Garrett Ellwood/NBAE via Getty Images
Five Off-the-Radar Areas Fueling the Nuggets Fast Start
On Tuesday, the Nuggets will play their 20th game of the season, when they face the Utah Jazz. Prior to the season, coach Michael Malone was vocal about not getting out to a losing record in the first 20 games. Check. An over-.500 record is already clinched.
Many of the reasons for the Nuggets successful start are obvious. The play of Nikola Jokić. Game-clinching plays made by newcomer Paul Millsap before he went down with a wrist injury. An improved defense, etc. But what else is helping? Here are five detail items that are fueling the Nuggets’ rise.

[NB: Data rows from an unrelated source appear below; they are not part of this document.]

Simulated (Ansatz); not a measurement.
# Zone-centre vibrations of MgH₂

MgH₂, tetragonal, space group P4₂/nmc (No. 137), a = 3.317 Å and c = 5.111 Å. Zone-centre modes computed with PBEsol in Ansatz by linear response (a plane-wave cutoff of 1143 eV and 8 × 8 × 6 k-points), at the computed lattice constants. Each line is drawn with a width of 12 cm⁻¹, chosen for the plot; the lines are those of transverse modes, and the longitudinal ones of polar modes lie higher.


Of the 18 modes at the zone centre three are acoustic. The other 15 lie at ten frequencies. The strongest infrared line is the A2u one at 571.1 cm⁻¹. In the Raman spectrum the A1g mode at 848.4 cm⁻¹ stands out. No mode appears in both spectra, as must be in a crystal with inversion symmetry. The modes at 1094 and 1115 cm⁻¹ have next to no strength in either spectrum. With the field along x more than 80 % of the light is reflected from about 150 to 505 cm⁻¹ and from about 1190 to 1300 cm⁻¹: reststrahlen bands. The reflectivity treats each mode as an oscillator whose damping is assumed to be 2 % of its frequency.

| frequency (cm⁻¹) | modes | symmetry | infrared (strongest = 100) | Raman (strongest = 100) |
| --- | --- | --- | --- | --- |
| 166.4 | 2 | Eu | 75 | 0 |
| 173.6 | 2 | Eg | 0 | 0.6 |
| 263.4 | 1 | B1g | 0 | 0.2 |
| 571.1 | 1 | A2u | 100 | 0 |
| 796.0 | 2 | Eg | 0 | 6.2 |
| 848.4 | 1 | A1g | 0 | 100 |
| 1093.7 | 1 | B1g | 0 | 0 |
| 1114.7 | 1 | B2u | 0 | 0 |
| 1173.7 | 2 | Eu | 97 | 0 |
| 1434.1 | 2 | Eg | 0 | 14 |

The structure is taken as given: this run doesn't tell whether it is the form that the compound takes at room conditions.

1. Getting to the paint and kicking out: Paint touches. You’ve heard the term. Or maybe you haven’t. Basically, it’s anytime the ball is in possession of a ball-handler in the paint. It is pertinent because guards driving into the lane forces help defenders, which opens up shooters at the 3-point line. The Nuggets have been collecting paint touches at a very high level this season, and it has helped generate a ton of open shots. Spot-up shooting is the Nuggets most used action, and it is made possible by constant attacking from guards. Never was this on better display than in the Nuggets’ win at Sacramento on Nov. 20. The Nuggets hit 15 3-pointers that night, and the persistent act of driving into the paint and passing out to open shooters was the chief reason why.
2. Kenneth Faried’s free throw shooting: This has been one of the under-the-radar improvements on the team this season. Kenneth Faried has been the best he’s ever been in making shots from the charity stripe, shooting a career-high 74.1 percent. And he’s been even better in fourth quarters, making 87.5 percent of his tries, which was on full display in the Nuggets’ win over Memphis last Friday. Faried went 5-for-6 from the free throw line in the fourth quarter of that game. Faried has improved his free throw percentage in each of the last two seasons, but this, so far, has been a breakthrough campaign at the line for the power forward.
3. Third quarters at home: Whatever the halftime message is in home games, Nuggets coach Michael Malone might just want to record it and play it back every night. In third quarters at the Pepsi Center, his team has outscored opponents an average of 28.0-25.3, is shooting 50.2 percent from the field, and collects assists on 70 percent of their 10.6 field goal makes. Defensively, the Nuggets are active with 2.2 steals and 1.3 blocks. And every time they’ve had a lead at the end of the period they’ve gone on to win the game. The Nuggets are 6-0 in those situations at the Pepsi Center. They are 8-2 overall in home games this season.
4. Emmanuel Mudiay keeping his dribble on baseline drives: And you thought this was going to be about his shooting, which, incidentally, has been the best of his career both from the field (40.6 percent thus far) and from the 3-point line (42 percent). His play off the bench has been vital in a few early-season wins. But this is about Mudiay making sure he’s a constant threat with the basketball. On drives that lead him toward the baseline, he’s largely eliminated jumping in the air with nowhere to pass. Now, he’s keeping his dribble alive all the way past the basket, curling back into the lane and finding teammates or an open look at the rim for himself. It has made him more of a threat, kept the pressure on the defense, and is a simple play that has resulted in points on many occasions.
Active hands: Being more aggressive on defense is one thing. Validating the extra activity by getting hands on basketballs is another. The Nuggets are among the league leaders in deflections per game, collecting 14.7 per night. And what that’s doing, even if the Nuggets don’t get the steal on a deflection, is throwing the opposing offense off rhythm, off schedule, and in late shot clock situations, making them have to scramble just to get a decent shot off. Gary Harris and Nikola Jokić are among the best on the team at deflecting passes, and in some cases getting the steal. All of this has boosted the team’s effectiveness in pick-and-roll defense, but the Nuggets’ added activity and energized hands this season has been key to an overall improved defense.